April 12 (Bloomberg) -- Wells Fargo & Co., the largest U.S. home lender, said lower expenses helped the company post a record profit in the first quarter even as revenue dropped and lending margins narrowed.
Net income advanced 22 percent to a record $5.17 billion, or 92 cents a diluted share, from $4.25 billion, or 75 cents, a year earlier, according to a statement today from the San Francisco-based bank. While the results topped estimates from analysts surveyed by Bloomberg, new home loans and mortgage banking income weakened, and the shares slipped 2.3 percent in New York trading.
Chief Executive Officer John Stumpf has concentrated on reducing expenses as demand for corporate and consumer loans sputtered. Stumpf, 59, has been helped by waning costs tied to faulty mortgages and foreclosures as housing prices rebounded and has sought more revenue from the bank’s mortgage business, which originated almost 1 in 3 U.S. home loans last year.
“In an environment where revenues are under pressure, people want to see banks control expenses,” Jason Goldberg, a New York-based analyst with Barclays Plc, said in a phone interview before the results were announced. Wells Fargo “does have some levers” to pull, he said. Goldberg has a buy rating on Wells Fargo’s stock.
Revenue fell 1.7 percent to $21.3 billion, according to the bank. The net interest margin, which represents the gap between what banks pay depositors and what’s earned on loans, narrowed by 8 basis points from the fourth quarter to 3.48 percent.
Wells Fargo compensated by cutting noninterest expense 5 percent to $12.4 billion, and it released $200 million in reserves as loan losses eased.
Quarterly profit at the community-banking division, which includes the branch network and mortgage business, rose 25 percent to $2.92 billion from a year earlier. Net income in wholesale banking rose 9.5 percent to $2.05 billion, while earnings from the wealth and brokerage unit climbed 14 percent to $337 million.
Mortgage banking profit fell 3 percent to $2.79 billion as the firm kept $3.4 billion in conforming home loans instead of selling them, forgoing $112 million in revenue.
Wells Fargo may be vulnerable because it’s the dominant home lender and refinancing of mortgages is slowing, said Bert Ely, an independent banking consultant in Alexandria, Virginia, in an interview on Bloomberg Radio’s “Surveillance” with Tom Keene.
“A big question is at this point in time: to what extent is Wells a one-horse trick? And if and when refi activity drops off, is Wells going to continue to do well?” Mortgage originations fell 13 percent from the fourth quarter to $109 billion and applications -- a gauge of future results -- fell 7.9 percent to $140 billion, the bank said.

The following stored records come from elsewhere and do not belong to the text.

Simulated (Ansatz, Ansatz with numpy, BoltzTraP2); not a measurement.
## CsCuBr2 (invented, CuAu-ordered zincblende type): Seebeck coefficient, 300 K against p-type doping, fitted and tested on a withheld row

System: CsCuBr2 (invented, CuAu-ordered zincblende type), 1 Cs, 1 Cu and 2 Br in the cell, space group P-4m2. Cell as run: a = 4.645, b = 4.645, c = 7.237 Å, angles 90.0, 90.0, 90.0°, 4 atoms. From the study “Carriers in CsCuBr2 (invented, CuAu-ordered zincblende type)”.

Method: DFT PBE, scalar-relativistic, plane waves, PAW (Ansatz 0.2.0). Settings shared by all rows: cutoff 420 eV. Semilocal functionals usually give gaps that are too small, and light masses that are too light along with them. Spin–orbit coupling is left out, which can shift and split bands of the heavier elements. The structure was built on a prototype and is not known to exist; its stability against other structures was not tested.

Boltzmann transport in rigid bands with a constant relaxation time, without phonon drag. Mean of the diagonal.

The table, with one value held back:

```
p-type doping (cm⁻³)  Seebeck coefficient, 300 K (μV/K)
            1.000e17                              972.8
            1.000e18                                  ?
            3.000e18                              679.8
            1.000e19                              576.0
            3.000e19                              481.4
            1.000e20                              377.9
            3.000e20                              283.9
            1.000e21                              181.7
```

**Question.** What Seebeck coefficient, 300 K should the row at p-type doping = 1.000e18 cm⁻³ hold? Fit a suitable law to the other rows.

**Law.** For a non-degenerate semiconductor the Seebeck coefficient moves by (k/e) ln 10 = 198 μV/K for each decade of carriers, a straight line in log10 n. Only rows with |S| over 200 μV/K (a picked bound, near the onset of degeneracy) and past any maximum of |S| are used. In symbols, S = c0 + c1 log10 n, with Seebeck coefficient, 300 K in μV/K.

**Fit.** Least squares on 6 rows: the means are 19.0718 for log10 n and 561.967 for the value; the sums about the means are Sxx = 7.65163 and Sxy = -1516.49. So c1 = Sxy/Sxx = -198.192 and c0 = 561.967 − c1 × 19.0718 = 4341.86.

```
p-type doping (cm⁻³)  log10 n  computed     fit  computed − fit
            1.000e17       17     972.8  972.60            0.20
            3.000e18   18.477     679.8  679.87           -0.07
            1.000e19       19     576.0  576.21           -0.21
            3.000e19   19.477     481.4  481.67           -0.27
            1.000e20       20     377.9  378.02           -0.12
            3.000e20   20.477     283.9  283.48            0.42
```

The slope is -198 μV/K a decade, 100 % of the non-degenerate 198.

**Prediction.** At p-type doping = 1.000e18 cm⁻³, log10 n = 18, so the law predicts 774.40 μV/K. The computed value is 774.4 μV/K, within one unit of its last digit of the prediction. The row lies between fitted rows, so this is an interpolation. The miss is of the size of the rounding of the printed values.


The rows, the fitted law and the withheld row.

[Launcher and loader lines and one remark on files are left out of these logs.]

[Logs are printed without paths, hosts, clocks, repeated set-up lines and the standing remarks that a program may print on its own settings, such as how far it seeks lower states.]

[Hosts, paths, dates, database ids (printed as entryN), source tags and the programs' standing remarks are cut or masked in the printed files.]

Investment banking fees climbed 37 percent from the year earlier to $353 million. It was the first time the lender broke out the results in a quarterly earnings statement after saying in its annual filing that it made $1.29 billion last year.
Wells Fargo has been building the securities business acquired in the rescue of Wachovia Corp. during the 2008 financial crisis. Stumpf has disclaimed any interest in displacing leading firms like JPMorgan Chase & Co. or Goldman Sachs Group Inc. from the top ranks, saying the bank is motivated merely by the needs of its customers.
The CEO has vowed to return more capital to shareholders, receiving approval to increase the quarterly dividend to 30 cents last month from 25 cents and promising more stock buybacks. The Federal Reserve approved Wells Fargo’s capital plan and the firm passed annual tests by the central bank to gauge the ability of U.S. lenders to weather an economic shock.
Wells Fargo declined 0.2 percent to $37.51 yesterday and slipped to $36.65 as of 9:35 a.m. in New York. The shares gained 9.7 percent this year through yesterday, trailing the 11 percent rise in the 24-company KBW Bank Index. Warren Buffett’s Berkshire Hathaway Inc. is the largest shareholder, with a stake of more than 8 percent, according to data compiled by Bloomberg.
The stock sells for about 1.8 times tangible book value, the firm’s theoretical liquidation price, compared with about 1.5 percent for commercial lenders in the KBW Bank Index.
“For investors looking at Wells Fargo, the revenue outlook is relatively more important,” said Richard Staite, a London-based analyst at Atlantic Equities LLP. “You need to see revenue growth to justify the slightly higher valuation.” Staite, who spoke before results were released, had a neutral rating on the stock and a $37 price target for 12 months.
JPMorgan, the biggest U.S. bank, said today that first-quarter profit rose 33 percent to an all-time high as improving consumer credit quality allowed the company to cut loan-loss reserves. While mortgage volume jumped 37 percent, mortgage-banking net income dropped 31 percent.